Swift Sword (Qing xia zhui feng jian, 1980) starts out as an apparent remake of the director's earlier Jade Raksha (Yo luo cha, 1968) but without the female avenger. It soon takes its own direction however.
Ho Meng-hua made the superb classic of wuxia of period action film with The Lady Hermit (Zhong kui niang zi, 1971), a film so thrilling that every one of the director's films thereafter has a certain expectation attached, which he alas never afterward lived up to, though he's rarely only run of the mill.
Swift Sword was his last film for Shaw Brothers after twenty years of turning in profitable product. His last is no embarrassment, but it's too bad he couldn't've gone out on a somewhat higher note.
Qiuxia (Lily Li) is the girl who saves the life of the titular character Bai Yiping the Swift Sword (Lung Yun), who fights with a cobra-hilt sword & tosses cobra darts. Now he is beholden to a member of the family he hates, all of whom fight with crescent spears.
He falls in love with Qiuxia, so puts aside his vendetta & plans to set out instead on a treasure quest, a hidden fortune in gold he would like to put to use helping others.
The duplicitous "Cold-blooded Five" are the worst of the evil men of the Leng clan, with a white-haired white-beared Lo Lieh playing the top bad guy who is alas also the father of Qiuxia.
These men insist on a proper marriage with good natured Qiuxia. She is the opposite of the evil men in her family, whose mother was kidnapped into the clan when young & sill awaits her time of vengeance.

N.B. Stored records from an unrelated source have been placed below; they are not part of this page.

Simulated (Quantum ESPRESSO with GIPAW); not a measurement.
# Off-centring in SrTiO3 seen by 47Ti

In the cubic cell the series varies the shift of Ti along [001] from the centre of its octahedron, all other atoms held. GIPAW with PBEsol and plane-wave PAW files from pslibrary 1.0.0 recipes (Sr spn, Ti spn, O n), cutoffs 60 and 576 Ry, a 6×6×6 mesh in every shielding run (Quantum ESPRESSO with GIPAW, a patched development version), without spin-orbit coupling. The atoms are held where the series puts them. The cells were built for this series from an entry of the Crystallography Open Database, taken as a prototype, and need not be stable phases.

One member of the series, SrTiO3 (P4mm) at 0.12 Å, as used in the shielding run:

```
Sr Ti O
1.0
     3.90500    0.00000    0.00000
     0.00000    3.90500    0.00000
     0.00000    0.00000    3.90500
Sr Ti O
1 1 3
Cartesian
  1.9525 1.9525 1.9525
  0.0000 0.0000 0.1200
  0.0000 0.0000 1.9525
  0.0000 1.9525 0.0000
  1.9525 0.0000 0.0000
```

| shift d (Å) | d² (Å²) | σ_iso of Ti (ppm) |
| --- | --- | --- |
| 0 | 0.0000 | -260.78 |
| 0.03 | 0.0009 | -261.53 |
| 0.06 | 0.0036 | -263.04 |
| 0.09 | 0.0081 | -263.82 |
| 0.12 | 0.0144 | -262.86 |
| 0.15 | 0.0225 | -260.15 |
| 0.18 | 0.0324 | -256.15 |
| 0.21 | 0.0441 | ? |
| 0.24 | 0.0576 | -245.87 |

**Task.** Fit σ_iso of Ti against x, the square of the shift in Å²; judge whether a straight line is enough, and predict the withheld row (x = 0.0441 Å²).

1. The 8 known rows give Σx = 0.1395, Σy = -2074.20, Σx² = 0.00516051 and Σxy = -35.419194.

The clan soon proves its intent is to kill Swift Sword in spite of the marriage agreement, & get their hands on his treasure map. They manage to cripple hlim permanently, failing for some inexplicable reason to deprive him of the treasure map before tossing him over a cliff to his presumed death.
The story shifts to other characters ten years later, with the character of Swift Sword reduced in consequence.
Xiaomei (Kara Hui Ying-hung) is the swordswoman whose brother General Xiaotong (Wang Yu) was wrongly treated by the government.
This brother/sister team have become wandering do-gooders. If they could obtain the aforementioned treasure, they would use it to help those in need, & so their paths cross with crippled Swift Sword, who manages still occasionally to be a fighter despite crutches or wheelchair.
The bad clan's skilled but villainous daughter Ningzhe Leng (Esther Niu Niu, preposterously passing for a boy for much of the film) provides some swordwoman action, a few conflicted emotions when she's tempted to leave the dark side, but is more filial than given credit for. She will rejoin her bad-guy father before the end, unconcerned that her clan has decided even she must die.
It's a childish story over all, par for the course for martial arts films of the era, moderately entertaining. With two swordswomen, nifty villains, a treasure, all kinds of weapons & open hand fighting, & an unintentionally whimsical duel from wheelchair, Swift Sword is an adequate film of its kind if you're in the mood for predictable wuxia.